The Rittenhouse Review

A Philadelphia Journal of Politics, Finance, Ethics, and Culture

Wednesday, January 25, 2006  

Time to Come Clean on Abramoff

The Washington Post today published a thoughtful editorial about the White House’s response to reporters’ inquiries about admitted felon Jack Abramoff was doing, or trying to do, during his meetings with administration staff members.

In a retort to Scott McClellan’s stonewalling, expressed thusly, “If you’ve got some specific issue that you need to bring to my attention, fine. But what we’re not going to do is engage in a fishing expedition that has nothing to do with the investigation,” the editors write (“Mr. Abramoff’s Meetings”):

This is not a tenable position. It’s undisputed that Mr. Abramoff tried to use his influence, and his restaurant and his skyboxes and his chartered jets, to sway lawmakers and their staffs. Information uncovered by Mr. Bush’s own Justice Department shows that Mr. Abramoff tried to do the same inside the executive branch.

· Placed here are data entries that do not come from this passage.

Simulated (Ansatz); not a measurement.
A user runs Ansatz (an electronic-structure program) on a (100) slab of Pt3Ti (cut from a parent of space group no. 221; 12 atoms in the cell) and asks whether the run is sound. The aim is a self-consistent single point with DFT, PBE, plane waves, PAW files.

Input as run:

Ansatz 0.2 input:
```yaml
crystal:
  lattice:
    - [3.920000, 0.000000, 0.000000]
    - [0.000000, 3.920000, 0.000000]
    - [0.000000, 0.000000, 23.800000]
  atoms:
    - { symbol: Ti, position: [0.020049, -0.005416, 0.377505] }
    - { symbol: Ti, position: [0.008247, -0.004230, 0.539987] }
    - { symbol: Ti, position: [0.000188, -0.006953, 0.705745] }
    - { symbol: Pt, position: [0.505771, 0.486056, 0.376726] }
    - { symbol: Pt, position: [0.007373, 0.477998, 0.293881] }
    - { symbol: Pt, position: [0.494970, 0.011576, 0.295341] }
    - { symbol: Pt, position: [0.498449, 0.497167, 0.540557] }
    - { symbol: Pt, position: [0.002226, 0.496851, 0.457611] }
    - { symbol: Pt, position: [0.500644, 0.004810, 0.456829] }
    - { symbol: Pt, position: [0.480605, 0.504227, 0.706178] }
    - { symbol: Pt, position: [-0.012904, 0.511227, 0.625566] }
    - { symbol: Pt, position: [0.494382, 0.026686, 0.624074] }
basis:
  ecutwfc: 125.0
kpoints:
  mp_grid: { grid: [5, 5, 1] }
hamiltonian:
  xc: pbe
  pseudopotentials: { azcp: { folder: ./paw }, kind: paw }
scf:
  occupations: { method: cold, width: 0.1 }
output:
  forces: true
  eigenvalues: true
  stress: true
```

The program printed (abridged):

Under these circumstances, asking about Mr. Abramoff’s White House meetings is no mere exercise in reportorial curiosity but a legitimate inquiry about what an admitted felon might have been seeking at the highest levels of government. Whatever White House officials did or didn’t do, there is every reason to believe that Mr. Abramoff was up to no good and therefore every reason the public ought to know with whom he was meeting.

It’s hard to believe details about Abramoff’s White House meetings will not become public at some point, and for all we know now, it was all in a lobbyist’s day’s work. Still, you’ve got to wonder what’s being held back, and why, while at the same time enjoying the discomfort of the likes of McClellan.